So you’re thinking of buying an A-Class? Don’t. There are many better hatches available, and even within the Mercedes-Benz stable there’s something better. It may be considered a crossover, but the Mercedes-Benz GLA250 is a Mercedes hatchback done right. I’ll explain…
I’ve never really been much of a fan of the A-Class. Right from launch I felt it was incomplete and outclassed by every one of its premium competitors. It couldn’t hold a candle to the VW Golf, largely due to the incoherent suspension setup which couldn’t decide if it wanted to be sporty or not.
It was always too firm, but underdamped – resulting in a jittery ride and a shoddy handling balance. In an earlier review of the A Class, I mentioned that it felt as if two separate groups had designed the front and rear of the chassis, and not once had they met up to compare notes. But in transitioning from trendy hot hatchback to urban crossover, the Mercedes-Benz GLA250 has matured and hit the sweet spot.
It’s not that much more than an A-Class, the Mercedes-Benz GLA250 boasting a mere 70mm more ground clearance, but it’s the additional suspension that rights all the wrongs of the junior Merc hatch.
The harsh riding A Class becomes supple and forgiving and the Mercedes-Benz GLA250 handles with more fluency. It may not corner with the same outright pace as the A250, but it grips better over mid-corner bumps and the mild body roll telegraphs front end grip quite deftly.

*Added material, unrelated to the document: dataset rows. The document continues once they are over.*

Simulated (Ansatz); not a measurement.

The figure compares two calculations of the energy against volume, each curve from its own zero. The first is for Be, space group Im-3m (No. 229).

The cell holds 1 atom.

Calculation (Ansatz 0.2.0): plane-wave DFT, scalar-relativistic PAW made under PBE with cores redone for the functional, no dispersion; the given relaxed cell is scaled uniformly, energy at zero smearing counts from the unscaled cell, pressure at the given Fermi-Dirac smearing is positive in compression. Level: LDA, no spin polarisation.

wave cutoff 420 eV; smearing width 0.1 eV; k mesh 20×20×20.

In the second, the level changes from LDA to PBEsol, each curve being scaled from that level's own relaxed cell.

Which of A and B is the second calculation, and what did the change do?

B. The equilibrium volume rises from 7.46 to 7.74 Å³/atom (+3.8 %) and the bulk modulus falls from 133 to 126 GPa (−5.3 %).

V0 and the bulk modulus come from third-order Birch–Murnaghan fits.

The softer handling makes the Mercedes-Benz GLA250 a more enjoyable car to drive; and with 4MATIC 4WD standard it’s able to handle most ‘loose road’ situations, be it wet weather or light Colin McRae imitation dirt driving. Despite having an ‘offroad’ setting in the drive mode selection system, it’s fairly incapable at handling anything more than a bit of dirt. Cock a wheel in the air and you’re going nowhere.
The boosted ride height and faux off-road body cladding are all that differentiate the Mercedes-Benz GLA250 from being a hatchback. The beefier styling cues are, personally at least, an improvement on the hatch’s visuals. However there’s a caveat to that, and an option box that must be ticked to get the full visual flair of the GLA250 – the standard xenon headlights look dreadful and are only average at best when it comes to night time illumination.
But despite being more or less a hatchback, performance isn’t quite up to hot-hatch levels. Power comes from a 2.0-litre turbo 4-cylinder, with outputs to the tune of 155kW and 350Nm. No manual ‘box is available, leaving drivers to deal with a 7-speed dual-clutch automatic transmission.
Power never feels as potent as the figures would suggest, and even the claimed 7.1 second 0-100km/h dash seems a bit optimistic. The gearbox is no doubt partly to fault – it isn’t the smoothest or most intuitive, although for daily use it’s sufficient without being abhorrent. Manual shift prompts are met with delay though, and a certain level of foresight is needed when doing it yourself.
Leave it to its own devices, and treat the Mercedes-Benz GLA250 with some modicum of respect, and the gearbox will look after consumption fairly well. After a week in my hands, the dash displayed consumption figures of 8.5l/100km – fairly middle of the road figures, but nothing to scoff at either, and not much more than a regular A Class would serve up.
However, in one area the Mercedes-Benz GLA250 serves up far more than the A Class does – and that’s in the back where the GLA offers 140 litres more luggage capacity. It’s more than you’ll find in any premium hatch – and perhaps that’s the biggest give-away that the GLA is a crossover, but it’s the only real give-away, and a welcome one.
In all aspects but one, the Mercedes-Benz GLA250 4MATIC bests the A Class – it’s more comfortable, more spacious, handles better, and arguably looks better. It drives as a pliant premium hatchback should. But there’s a catch to that, and an expensive one. At R641 176, the Mercedes-Benz GLA250 is an expensive alternative to the A Class, and one that hasn’t yet benefitted from the updates the A Class has.